In “Assassination” we’re well beyond Watergate--or any overly reverent concepts of the presidency. President Craig, identified as Reagan’s successor, is impotent, and his sexual inadequacies are bandied about at press conferences. First Lady Craig is a feline feminist on spiky heels who constantly threatens to knee her bodyguards--and dashes off with the willful wiliness of a ‘30s screwball heiress (Claudette Colbert has to be one of her models). The presidential chief of staff is a stuffed shirt and bully, up to all kinds of strange antics. (Topical humor here?)

As for members of the Secret Service, they apparently drink too much, sleep too late and sleep around with one another. The only people who seem to take their jobs seriously are the terrorists after One Mama. They’re a grim-faced, tight-lipped bunch, and at one point, their leader--perhaps angry at all the folderol around him--remarks: “Listen! Terror is a serious game.”

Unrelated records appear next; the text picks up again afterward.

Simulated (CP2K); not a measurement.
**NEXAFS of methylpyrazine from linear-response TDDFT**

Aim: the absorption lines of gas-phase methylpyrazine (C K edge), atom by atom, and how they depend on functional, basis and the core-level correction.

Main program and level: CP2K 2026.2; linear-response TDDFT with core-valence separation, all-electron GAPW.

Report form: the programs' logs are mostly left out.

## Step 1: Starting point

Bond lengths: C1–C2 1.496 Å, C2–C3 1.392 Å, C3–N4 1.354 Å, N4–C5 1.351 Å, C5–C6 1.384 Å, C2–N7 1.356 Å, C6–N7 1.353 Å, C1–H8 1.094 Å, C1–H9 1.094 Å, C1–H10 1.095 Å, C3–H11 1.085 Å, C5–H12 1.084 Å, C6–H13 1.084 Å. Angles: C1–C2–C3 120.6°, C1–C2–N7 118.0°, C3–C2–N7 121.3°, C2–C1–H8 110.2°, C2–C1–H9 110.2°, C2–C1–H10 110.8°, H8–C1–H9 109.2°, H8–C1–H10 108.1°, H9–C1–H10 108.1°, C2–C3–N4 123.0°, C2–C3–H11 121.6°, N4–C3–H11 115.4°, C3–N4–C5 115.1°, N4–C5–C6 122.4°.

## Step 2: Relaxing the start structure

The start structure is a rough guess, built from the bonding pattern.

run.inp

Maybe, but “Assassination” isn’t. Director Peter Hunt--editor of most of the Sean Connery James Bond films and a thriller specialist since--handles the action briskly and the dialogue languorously. Writer Sale, a 40-year movie veteran with dozens of credits (including “Abandon Ship!” and John Ford’s “When Willie Comes Marching Home”), contributes some nice wisecracks. But overall, “Assassination” (PG-13) is a floundering enterprise, almost like a hit squad that’s lost its bullets. However much you like Bronson, by the end you’re likely to be floundering yourself.